A directors prerogative. How did I decide that I was ready and that I was finally capable to direct a show?
I can honestly say that I don’t think I’m ready. Not 100%, to be totally honest. But…I’m ready to answer the calls made of and by directors. How do I know? I’ve spent the last year observing other directors and answering questions in my head. Okay, sometimes I answer them out loud and overstep my boundaries. I back up. It’s not my show, it’s not my vision. But sometimes my answer is used in the directors vision. It works for them and it works for me.
I like the idea of walking away from something that has a bit of me in it–that I can see myself on stage even when I’m not the actor.
I knew I was further along in my development to be a leader when directors, whom I was or was not yet working with, asked my opinion or sought my insight into their shows. I was valued for my eye and my suggestions were utilized more and more–and not just for costumes or make up. I was solving problems. I stepped into the shoes easier than I thought but I say this with the caveat, I’m still testing the size and seeing how I fit into the spectrum of being a productive director.
I decided that I should further test my capabilities by actually diving head first. It was my second year at my black box and I had sat on the board for a year. An opportunity was positioned to by our General Productions Chairperson to host a summer festival of one acts. I don’t know where his inspiration came from but it was brilliant and I wanted in. Fortunately, not only was I burgeoning in productive and production value, but I was also on good terms with the board and GPC–I got a slot as director.
In fact…I got two slots as director. I had two shows under my control. Now I don’t know how much you know about one act shows but they aren’t 40-60 minutes, they can be, but sometimes they are under 10 minutes. I had two, they averaged 11-15 minutes each and were centered on two women suffering a loss. One was a familial loss and the other was a loss of self.

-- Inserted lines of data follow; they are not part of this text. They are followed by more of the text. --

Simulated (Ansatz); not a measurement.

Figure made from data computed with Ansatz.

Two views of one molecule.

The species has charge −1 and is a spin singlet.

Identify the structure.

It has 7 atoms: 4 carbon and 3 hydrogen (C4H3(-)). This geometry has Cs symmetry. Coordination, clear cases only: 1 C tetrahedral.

I did everything that would’ve been asked of a ‘real’ director–set design (which was minimal since I shared the stage with several other shows), costumes (which I assisted or handled for all of the shows), make up (again…assisted with all of the shows), blocking, lighting, and casting. It was an whirlwind experience that only last four months but were some of the best moments of my life. I started this blog after the beginning of the end from last years OneActs. I learned so many new skills and opportunity areas within myself that I’m taking into this production.
So, here I am, providing my plan of plans and what I hope to accomplish by the end of October. This gives me a bit of leeway before auditions to change and fully relish and marinate with my designs. These will be done in no particular order but I hope you enjoy what I draw up:
- Show aura
- Set design–including lobby, seating, and flooring
- Costume design–this should be interesting, my mother and aunt are helping me with these items.
- Light design
- Musical intent–including entrances and exits (this means who all is supposed to be on stage based on preceding and following scenes)
- Choreography intent–including entrances and exits (” “)
- Production staff meeting
- Thank you gifts
- Director bio, note, live curtain speech
It’s not the biggest list but it contains a lot of minor details–should I use LEDs, do I need two baritones, I don’t think I want dancing here, etc.–that could make or break a show. Things will have to be weighed heavily and remain subject to change upon casting and any limitations I may or may not have considered once we are up and running. Flexible.